Joining me in this episode is Ashley Lannquist, who joined the firm last fall. She’s worked in the digital currency space for a number of years and we’re excited to have her on the Glenbrook team. Hello, Ashley. I’ve been looking forward to this discussion since we came back from the New Year’s break.
Ashley Lannquist: Hi, Russ. Likewise.
Russ Jones: Good. Can’t tell you how much I’m interested in your perspective on some of these things. I have my own thoughts about what were the key developments, and I look at stablecoins as a payments professional, not as a cryptographer, not as a blockchain technologist, but just where does it fit in the payments industry, and I’m watching it pretty closely as you know. You and I spent a fair amount of time last fall sending money back and forth to one another and it helped me a lot sort of come to grips with how a lot of these things work.

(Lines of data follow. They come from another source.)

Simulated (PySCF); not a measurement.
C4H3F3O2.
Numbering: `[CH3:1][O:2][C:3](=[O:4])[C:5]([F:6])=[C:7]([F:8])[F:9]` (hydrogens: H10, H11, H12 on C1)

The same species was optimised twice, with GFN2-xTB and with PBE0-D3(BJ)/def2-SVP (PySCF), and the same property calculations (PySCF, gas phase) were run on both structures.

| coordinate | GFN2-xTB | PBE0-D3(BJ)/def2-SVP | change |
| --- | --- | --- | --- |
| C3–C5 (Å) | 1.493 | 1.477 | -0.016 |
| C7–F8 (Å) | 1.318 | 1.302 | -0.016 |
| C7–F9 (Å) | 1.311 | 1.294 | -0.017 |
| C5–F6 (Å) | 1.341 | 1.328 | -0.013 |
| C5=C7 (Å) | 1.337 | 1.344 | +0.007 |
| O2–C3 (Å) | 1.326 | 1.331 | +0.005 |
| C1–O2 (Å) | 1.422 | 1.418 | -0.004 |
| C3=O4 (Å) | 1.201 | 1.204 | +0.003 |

Just thinking about the major things that happened in 2025, what’s your top take on the key development last year, if you will?
Ashley Lannquist: There was a lot of political tailwind in support of stablecoins and cryptocurrencies last year, I will say that. So the GENIUS Act was approved in the summer. This provided clear guidance to stablecoin issuers about the requirements they have, new requirements to 100% back customer reserves, for instance, and a couple other measures. And that provided some clarity to the market, the stablecoin issuers, and in general with the administration, there’s regulatory support in tailwind across cryptocurrency, including stablecoins.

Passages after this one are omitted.